Why the Huge Valuations for Internet Companies?

People who have an interest in driving up the prices of stocks understand that financial value cannot be made to exceed economic value for very long. Generally, accurate information about the company will emerge, its economic value can then be determined, and if the share price is too high, it will fall. Hence, to get and hold a financial price, it must be made to appear that the economic price is at that level. To inflate financial value over real value requires that real value be measured as more than it is, and there are often imaginative schemes to achieve this. In fact, this is a frequent practice in the capital markets.
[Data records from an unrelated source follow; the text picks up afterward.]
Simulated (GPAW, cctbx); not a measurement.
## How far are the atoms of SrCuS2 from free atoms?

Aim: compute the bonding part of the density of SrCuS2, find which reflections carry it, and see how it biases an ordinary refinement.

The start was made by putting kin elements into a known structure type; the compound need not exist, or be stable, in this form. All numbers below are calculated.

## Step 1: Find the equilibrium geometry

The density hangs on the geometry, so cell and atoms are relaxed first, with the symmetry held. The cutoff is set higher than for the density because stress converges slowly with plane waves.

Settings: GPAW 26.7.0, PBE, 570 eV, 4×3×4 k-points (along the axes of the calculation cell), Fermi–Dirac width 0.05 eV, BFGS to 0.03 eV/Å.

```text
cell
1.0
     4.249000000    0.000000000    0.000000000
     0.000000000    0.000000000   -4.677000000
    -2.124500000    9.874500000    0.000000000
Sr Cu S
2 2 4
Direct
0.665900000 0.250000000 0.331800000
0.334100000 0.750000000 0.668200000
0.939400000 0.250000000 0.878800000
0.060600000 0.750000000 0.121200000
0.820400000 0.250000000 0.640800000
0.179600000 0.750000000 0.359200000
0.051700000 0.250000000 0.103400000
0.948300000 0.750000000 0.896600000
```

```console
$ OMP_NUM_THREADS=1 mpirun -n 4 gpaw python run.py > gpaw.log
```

For example, during the late 1980s, manufacturers spun off money-losing divisions as independent companies, and bank analysts repeatedly came up with positive reports for investors on the new firms. This was also done to support recapitalizations of airlines and other types of firms. The method of obtaining positive recommendations was to assume that labor productivity at the division or the airline would rise dramatically in the future. The rationale for this assumption was usually new management or an employee stock incentive plan. Enhanced productivity would result in lower costs to the company, which would then generate a profit. The profit could be forecast to grow in the future, permitting a positive discounted present value to give economic and hopefully financial value to the firm. Shares in the firms or bonds were then issued and sold to the public. In the actual event, however, most of the assumed productivity improvements never occurred, the companies made no profits, and therefore had no economic value so that their financial value collapsed. Investors took a bath.